Hong Kong has been in the news a lot recently for failures of protecting free speech. A popular book by a world-famous author being label indecent. Children’s books being removed to a “closed section.” Freedom of the press in danger from self-censorship while being undermined by the government. These all add up to an unattractive picture of a country once seen as a beacon of freedom of expression in Asia, now bowing to government and social pressures.
At a recent press conference, Hong Kong Journalism Association chairperson, Chris Yeung Kin-hing, said editorial freedom is being eroded by government priorities on national security and sovereignty.

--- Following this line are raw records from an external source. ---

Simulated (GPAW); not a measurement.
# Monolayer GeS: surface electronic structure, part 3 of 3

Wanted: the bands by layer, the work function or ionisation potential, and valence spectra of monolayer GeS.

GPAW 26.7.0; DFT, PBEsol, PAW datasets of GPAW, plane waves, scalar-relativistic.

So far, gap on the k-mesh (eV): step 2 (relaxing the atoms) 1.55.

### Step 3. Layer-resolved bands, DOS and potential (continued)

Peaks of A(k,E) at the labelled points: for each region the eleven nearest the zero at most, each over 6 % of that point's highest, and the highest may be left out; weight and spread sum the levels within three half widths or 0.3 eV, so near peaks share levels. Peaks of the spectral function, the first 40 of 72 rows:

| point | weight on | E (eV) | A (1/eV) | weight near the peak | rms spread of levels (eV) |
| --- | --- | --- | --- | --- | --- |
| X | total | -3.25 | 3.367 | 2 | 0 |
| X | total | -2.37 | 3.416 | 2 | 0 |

In July, when the Security Bureau proposed a ban on the Hong Kong National Party (HKNP), a pro-independence political party, they used media reports as evidence against HKNP. Yeung mentioned when these things occur repeatedly, reporters feel pressure in covering politically sensitive issues, leading to self-censorship.
Around the same time in July, Hong Kong’s Obscene Articles Tribunal determined Haruki Murakami’s latest book Killing Commendatore to be obscene, a ruling that means the book cannot be sold or borrow at a library by anyone under 18 years old, and that bookstores must sell the book with its cover wrapped and warnings of its content displayed prominently.
President of PEN Hong Kong, Jason Y Ng, told the Guardian that “for a place that holds itself out as Asia’s world city, the Hong Kong authorities’ views toward sexuality and the literary treatment of it are archaic.”
The ruling also caused Killing Commendatore to be pulled from booths at the Hong Kong Book Fair, an event that is meant to celebrate the freedom of reading and the diversity of books.
This was on the heels of Anti-LGBTIA+ groups in Hong Kong successfully getting 10 LGBTQIA+ positive and neutral children’s books removed from their normal selection and placed in a “closed section” where they can only be accessed by children with a parent’s guidance. The books in question were titles like Mommy, Mama, and Me and Tango Makes Three a popular picture book about gay penguins parenting. The neutral books in question don’t necessarily promote homosexuality, but did acknowledge it’s existence, with titles like The Family Book and books that address gender identity with small children like The Boy in the Dress.
This decision directly violates the UNESCO Public Library Manifesto that Hong Kong libraries follow. The manifesto says that libraries should provide “free and unlimited access to knowledge, thought, culture and information.”
Hong Kong has previously been considered one of the more LGBTQIA+ friendly places in Asia, making this decision all the more worrisome. Rachael Jolley, editor of Index on Censorship, said the recent restrictions “appear to be part of a worrying trend in China to be more restrictive about how sex is portrayed in books, and what is ‘allowed’.”